So there you go. Straighten up and fly right, get your head in the game, stop being so obstinately insane. If you don't, we'll slip into a deeper recession and that'll just make you crazier -- which, in turn, will just make everything worse.

Heed the crystal ball of David Brooks. When everyone's a lunatic, logic is useless. And that's why Republican economic proposals are better -- they aren't logical.

-Wisco

3 comments:

vet said...

That's an interesting column, and thank you for pointing it out. Brooks seems to be predicting pretty much a re-run of the 1930s. "Nothing to fear but fear itself." It's pessimistic, but not implausible.

Where I think you're unfair is in characterising him as a Republican shill. Nowhere does he suggest that the Republicans have any better idea what to do than the Dems.

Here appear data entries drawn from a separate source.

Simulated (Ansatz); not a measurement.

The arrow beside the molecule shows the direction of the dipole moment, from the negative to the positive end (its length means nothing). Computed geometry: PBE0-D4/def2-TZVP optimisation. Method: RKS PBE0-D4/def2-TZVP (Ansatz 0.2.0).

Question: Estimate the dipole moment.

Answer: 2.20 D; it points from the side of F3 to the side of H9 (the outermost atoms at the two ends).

I'm delighted to see Obama conspicuously trying to be "non-partisan". Obama has a chance to rebuild trust, and I think he sees that. It means perservering in two things: talking directly to the people, a la FDR, and continuing to reach out to the Repubs, even though he keeps getting rebuffed.

Wisco said...

I've noticed that you're a lot more of a fan of bipartisanship than I am. When someone is dead wrong, it's not only unwise incorporate their ideas, it's not especially constructive. Going along to get along doesn't really serve any purpose, other than make a more pleasant workplace for legislators.

It's ironic that you see an attack on New Deal Keynesianism as call to FDR's take on consumer confidence. Seems to me you've got a bit of a contradiction there.

And Brooks is a senior editor at the neocon Weekly Standard -- he's always partisan and he is a Republican shill. That's the job he punches in for every morning.

MarDanz said...

"The Worst-Case Scenario...."

Sounds like something he dictated into a butt-smuggled *tape-recorder while pruning for hours in a sensory deprivation tank.

Fak David Brooks and all his lovers and followers.

All stand in shock and awe for the great and powerful, NostraDramaBrooks!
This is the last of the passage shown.